I Hope You Don’t Mind Me Writing by Lucy Spraggan – Book Review

i hope you don't mind me writing lucy spraggan logo review

by Roger Crow

There was a time when hearing an album involved either taking a punt and shelling out; borrowing it from a mate or renting it from the library. Of course these days it’s a different story. So while tackling bad guys on the Xbox, I find Lucy Spraggan’s new album on a music-sharing site and give it a go.

It’s a little like inviting an old friend into my living room, telling me their innermost feelings, breaking my heart, and then just leaving.

It’s a few years since I saw Lucy play in York, an intimate gig, aka small, in which she had to cope with some of the most offensive ‘fans’ I’ve encountered. She rose above it and gave terrific versions of her X Factor hits ‘Tea and Toast’ and the jawdroppingly catchy ‘Beer Fear’.

There’s been a lot of water under the bridge since then, and her fourth album, I Hope You Don’t Mind Me Writing, reveals how much she’s matured as a songwriter, but not lost that skill of penning witty songs that bounce along.

i hope you don't mind me writing lucy spraggan album review artwork“Addressing issues that touch almost everyone”

It is reminiscent of The Streets at times – and there’s a couple of songs that take my breath away with their touching themes. ‘Dry Your Eyes’ is more of a mild sniffle compared to the full on blubfest contained in this album.

Spraggan was never one of those manufactured pop stars I could see winning The X Factor. But if there was an indie version, which is not such a bad idea, she would have slotted in perfectly. It didn’t matter. She’s one of the brightest stars to emerge from the UK music scene in many a moon, and ‘Dear You’ is in the running for the most touching song of the year. It packs a sucker punch as powerful as Adele’s ‘Someone Like You’.
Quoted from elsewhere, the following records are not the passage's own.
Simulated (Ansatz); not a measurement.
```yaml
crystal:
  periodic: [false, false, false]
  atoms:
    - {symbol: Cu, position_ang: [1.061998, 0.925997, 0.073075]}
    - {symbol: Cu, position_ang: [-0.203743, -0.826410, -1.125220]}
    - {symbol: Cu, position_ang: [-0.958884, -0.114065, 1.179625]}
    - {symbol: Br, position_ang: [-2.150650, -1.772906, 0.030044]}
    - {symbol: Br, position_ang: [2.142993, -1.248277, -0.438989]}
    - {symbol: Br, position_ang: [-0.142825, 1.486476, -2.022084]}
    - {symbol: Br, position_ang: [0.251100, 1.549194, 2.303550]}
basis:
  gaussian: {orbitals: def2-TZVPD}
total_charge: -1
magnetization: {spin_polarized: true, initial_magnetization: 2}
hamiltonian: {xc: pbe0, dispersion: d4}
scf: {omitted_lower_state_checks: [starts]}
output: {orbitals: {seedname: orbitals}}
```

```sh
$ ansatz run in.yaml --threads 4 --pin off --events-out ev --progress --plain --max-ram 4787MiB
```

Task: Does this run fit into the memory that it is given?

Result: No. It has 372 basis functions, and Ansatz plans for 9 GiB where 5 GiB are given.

But the masterstroke is ‘All That I’ve Loved (For Barbara)’, a heartbreaking tune that left me on the verge of roaring. Lucy says it’s the album she’s most proud of, and I can understand why. There’s enough light and shade here to ensure there’s laughs amid the tears. ’Freddos Aren’t 10p’ should touch a chord with anyone, regardless of their age.

It takes guts to be this honest. Addressing issues that touch almost everyone. The heart-on-the-sleeve approach in a world seemingly dominated with generic dance tunes is all the more welcome.